Sal Mineo in life was baby-faced, short and fit, however not as ripped and muscular as the actor playing him in this film. Sal was a sweet, kind man who pretended for his film-going public to be a kind of tough guy with a likeable sense of humor. He spent his career trying to be more like what he admired in other iconic men of the silver screen—like, say, Steve McQueen or Paul Newman, a real “cool hand Luke,” always very aware of his sex appeal. One aspect of Sal that Franco is spot-on in depicting is the homoerotic qualities in the way Sal worked on his body to try and remain an object of desire for his fans and lovers, a routine which in Mineo’s day was not as widespread in the gay community of the 70’s as it is now in contemporary gay life. Sal was at the time an openly gay actor who paid his dues while worshipping at the same altar of hyper-masculinity that we all did in those days. For example, the workout sequence at the beginning of the film beautifully references the same scene in William Friedkin’s infamous film CRUISING, where Al Pacino as undercover cop Steve Burns works out in his apartment in the Village; both of their faces become masks of sweat and pain to hit that degree of perfection in their bodies to attract and be accepted as one of the Alpha-males that dominated the leather scene at the time. It is no accident that Val Lauren played the same role in Franco’s INTERIOR. LEATHER BAR, which re-imagines the infamous lost footage of Friedkin’s film.

Franco does not try to use the running time to tell us about Sal’s life or career in this movie. SAL is a tone poem or jazz riff on Sal Mineo and I imagine that the reasons for this may have simply been that Franco did not have the money or the time to do anything else. What saves the film for me is the manner in which Val Lauren inhabits the skin of his subject.

There was a fascinating moment at the Larry Edmunds Bookshop the night I saw the film, where both the author of the biography of SAL, Michael Michaud, and Val were seated at a table preparing to sign copies of the well-researched book. Val was sitting under a large color portrait of Sal Mineo and every few minutes he could not help himself from studying the portrait in ways that were compelling, as if he could not escape the mysterious glamour of what Sal Mineo has now become for film buffs: a ghostly reminder of the tragic cast of REBEL WITHOUT A CAUSE and now perhaps a gay icon like James Dean.

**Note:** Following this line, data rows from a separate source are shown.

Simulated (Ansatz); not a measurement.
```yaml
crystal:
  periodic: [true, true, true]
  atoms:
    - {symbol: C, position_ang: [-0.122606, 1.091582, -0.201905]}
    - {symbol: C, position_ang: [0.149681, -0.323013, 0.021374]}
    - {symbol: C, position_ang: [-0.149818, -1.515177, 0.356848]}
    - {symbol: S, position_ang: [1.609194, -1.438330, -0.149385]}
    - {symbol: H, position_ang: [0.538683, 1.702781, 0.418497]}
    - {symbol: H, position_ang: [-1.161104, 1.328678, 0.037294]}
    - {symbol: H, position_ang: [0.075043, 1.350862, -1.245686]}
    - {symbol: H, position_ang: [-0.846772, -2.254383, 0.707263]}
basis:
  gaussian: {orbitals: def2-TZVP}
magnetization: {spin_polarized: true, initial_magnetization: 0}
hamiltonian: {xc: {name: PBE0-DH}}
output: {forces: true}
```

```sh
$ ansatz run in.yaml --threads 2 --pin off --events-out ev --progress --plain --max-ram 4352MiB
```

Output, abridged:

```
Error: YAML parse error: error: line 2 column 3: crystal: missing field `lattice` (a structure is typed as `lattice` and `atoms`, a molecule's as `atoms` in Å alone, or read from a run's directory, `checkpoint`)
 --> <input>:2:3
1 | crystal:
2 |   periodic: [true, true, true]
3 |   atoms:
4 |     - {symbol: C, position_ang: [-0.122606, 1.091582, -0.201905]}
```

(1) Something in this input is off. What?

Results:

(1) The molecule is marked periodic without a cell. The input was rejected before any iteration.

The Sal Mineo I knew was very much a product of old Hollywood, the era of studio control and arranged dates to fan the flames of desire in young girls through fan magazines, and yet Sal lived long enough to see this system fall away only to be replaced with no safety net for actors to rely on to keep their careers on track. By the time I met Sal he had already accepted who he was and was very open about his sexuality. When I first got to know him he had just done a Ken Duncan photo shoot for the infamous AFTER DARK magazine which was one of the first gay entertainment magazines created for gay men by gay men, yet without ever mentioning the words “gay” or “homosexual” within its pages. One of the haunting aspects of the film SAL is the use of the dreamy song WHERE FLAMINGOS FLY, recorded by Peggy Lee (although in the film the singer is Helen Merrill). The song fits the persona of Sal Mineo like a glove and instantly gave me an image of him shirtless, wearing a fur coat and bolero hat, with tight black pants, posing for Ken Duncan, a flamingo about to take flight. This is a beautiful way to think of Sal, where even in death he has taken flight, his soul now soaring high up and far away from the pavement of the parking lot where he was killed.

There was at around the same time another actor living in Hollywood so much like Sal named Gregory Rozakis, who debuted in a film by Elia Kazen called AMERICA, AMERICA, and he was also a beautiful short, muscular young man who lived an openly gay lifestyle. Gregory was another flamingo ready to take flight and he too met a premature death in 1989, only from AIDS rather than from an act of violence. Gregory was a playwright as well as an actor, and I was always running into him at clubs and especially at the baths, before AIDS ended the party forever. Both he and Sal knew each other and we used to run into one another at Joe Allen’s, which was across the street from the most infamous bath house in LA, “The 8709.”

I know if these two men were still alive and able to see this dreamlike film it would speak to them as it did to me the other night, and they would be seduced as I was watching onscreen as Val Lauren effortlessly captured the essence of Sal Mineo in gesture and voice in the random act of daily living. Perhaps the most Sal-like thing he did on-camera was tell someone on the phone to stop giving money to his mother because she was always taken care of by him. Sal was a good son, this we know.

Val should get a lot of work from this film if it is seen by the right people in Hollywood, and James Franco is a work-in-progress and will only get better. What Franco has ultimately done here is to create a window of time to observe the very self-involved and driven Sal Mineo making calls, working out, and hoping that this play he was doing in Westwood would jump-start his career. Gregory did the same thing and both men avoided the reality of getting older by pushing themselves every day with workouts in the daytime and cruising at night, forever reflecting their images with what they desired in other men as well as themselves. In a way, perhaps fate was kind to Sal Mineo by allowing him to make an exit before time took charge, as it always does, and one day both Gregory and Sal would be 60 and all their dreams would disappear like so many flamingos taking flight.